Noted environmental historian William Cronon is facing retaliation by politicians in Wisconsin who are using an Open Records Act request in an attempt to view Cronon’s personal and professional e-mails. This effort is a gross abuse of the freedom of information laws and of the principle of open governmental records. Politicians in Wisconsin made this request in direct response to Cronon’s recent op-ed piece in the New York Times, which provided historical contextualization of the recent attempts to strip Wisconsin state workers’ collective bargaining rights and criticized those efforts. This freedom of information request represents a blatant attack on a single professor’s academic freedom in an attempt to silence him.
Faculty and teachers everywhere should be concerned about this assault on academic freedom and the possibility that it could set a precedent for intimidating professors elsewhere in the United States and around the world. William Cronon is a tenured full professor of history with an international reputation that will offer him considerable support in this legal situation. Many other professors and teachers have no tenure protections and limited access to legal support. As Cronon’s academic freedom is attacked, so is that of all of these more vulnerable educators.

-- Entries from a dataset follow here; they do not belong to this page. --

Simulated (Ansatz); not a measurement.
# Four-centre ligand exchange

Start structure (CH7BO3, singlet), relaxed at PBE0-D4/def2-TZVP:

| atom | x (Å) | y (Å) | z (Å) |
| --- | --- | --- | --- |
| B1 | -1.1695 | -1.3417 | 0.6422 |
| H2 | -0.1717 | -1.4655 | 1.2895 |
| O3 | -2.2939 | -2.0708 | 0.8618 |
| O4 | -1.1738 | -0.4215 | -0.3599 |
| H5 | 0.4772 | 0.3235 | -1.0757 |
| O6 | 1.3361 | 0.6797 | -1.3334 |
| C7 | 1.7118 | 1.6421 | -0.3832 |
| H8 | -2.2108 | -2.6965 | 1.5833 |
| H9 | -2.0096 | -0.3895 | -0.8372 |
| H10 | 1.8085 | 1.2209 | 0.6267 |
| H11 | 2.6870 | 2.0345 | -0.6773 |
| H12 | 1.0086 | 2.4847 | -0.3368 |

Universities across the country are asking professors to get more involved in “service learning” and “engaged learning,” which involves professors acting as public figures in the media. Universities trumpet their professors’ engagement in the media in order to recruit more students, win more funding, and market their institutions. The University of Wisconsin at Madison thus proudly announced William Cronon’s op-ed in the New York Times. University of Wisconsin at Madison Chancellor Biddy Martin’s response to the open records request in this case is very disappointing. Universities across the United States should offer a clear and unambiguous defense of professor Cronon’s academic freedom.
William Cronon’s own blog discusses this case in detail.
News services across the internet are picking up this important story. The New York Times ran this story about the attack on Cronon. The Chronicle of Higher Education ran this story on the case and the University of Wisconsin’s immediate response. Paul Krugman’s blog commented on the story. Salon ran this story. The Nation offered this assessment.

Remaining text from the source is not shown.